Brexit’s Contested European Pasts

Thursday, July 13, 2017
John McIntyre - Room 201 (University of Glasgow)
Rieke Trimçev , Universität Greifswald
Félix Krawatzek , Nuffield College, University of Oxford
In the wake of the Brexit vote, the Independent warned about the short institutional memory which contributed to forgetting the EU’s “staggering achievements”. The referendum on Britain’s future relationship with the EU exposed domestic as well as continental audiences to a politics of contingency: before and after the vote, ‘Brexit’ signified a future beyond political imagination, a rupture in time. “Brexit means Brexit” is only the most prominent attempt to cover this great unknown. References to a shared past became an important means in negotiating the meaning of and response to the referendum. However, Brexit is itself part of a gradual divide between Britain and the EU and diverging narratives about the idea and memory of Europe.

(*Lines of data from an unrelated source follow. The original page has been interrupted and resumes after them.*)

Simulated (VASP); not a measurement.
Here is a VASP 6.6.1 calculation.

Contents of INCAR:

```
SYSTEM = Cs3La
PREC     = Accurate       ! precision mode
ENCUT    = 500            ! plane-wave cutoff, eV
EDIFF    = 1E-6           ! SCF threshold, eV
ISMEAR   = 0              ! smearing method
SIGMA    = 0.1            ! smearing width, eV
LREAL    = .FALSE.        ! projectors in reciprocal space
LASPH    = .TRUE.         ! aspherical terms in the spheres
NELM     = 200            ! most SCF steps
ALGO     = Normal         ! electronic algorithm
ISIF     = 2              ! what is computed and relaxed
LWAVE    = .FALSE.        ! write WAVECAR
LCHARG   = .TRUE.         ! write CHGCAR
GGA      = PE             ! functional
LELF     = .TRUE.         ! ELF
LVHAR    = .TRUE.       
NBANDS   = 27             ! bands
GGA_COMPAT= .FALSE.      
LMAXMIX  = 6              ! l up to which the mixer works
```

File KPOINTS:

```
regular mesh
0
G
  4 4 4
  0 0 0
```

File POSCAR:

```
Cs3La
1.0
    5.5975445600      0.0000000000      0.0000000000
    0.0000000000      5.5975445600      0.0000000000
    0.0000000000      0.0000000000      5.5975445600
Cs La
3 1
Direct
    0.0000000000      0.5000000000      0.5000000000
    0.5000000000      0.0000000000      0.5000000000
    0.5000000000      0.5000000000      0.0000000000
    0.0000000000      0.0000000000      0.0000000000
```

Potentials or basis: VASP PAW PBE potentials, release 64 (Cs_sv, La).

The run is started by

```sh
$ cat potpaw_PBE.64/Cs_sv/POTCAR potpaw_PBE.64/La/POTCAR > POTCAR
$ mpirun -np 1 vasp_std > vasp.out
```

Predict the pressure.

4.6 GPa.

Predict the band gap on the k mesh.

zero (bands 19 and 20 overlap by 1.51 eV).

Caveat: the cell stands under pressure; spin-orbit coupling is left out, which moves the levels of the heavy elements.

This paper builds on a larger research which compares the role of ‘Europe’ in memory discourses in six different European countries between 2004 and 2016. Our corpus consists of articles from major daily newspapers and is analysed through a combination of qualitative content analysis and quantitative text analysis. The combination of these methods allows for an analysis of continuous and changing discursive patterns. Studying this corpus allows us to shed light on three questions in particular: How does the image of Europe presented in Britain differ from that in other EU countries? Which other memory strategies became visible in the UK? How can a comparison with the discourses around the earlier EU referenda of 2005 in France and the Netherlands contribute to our understanding of Brexit?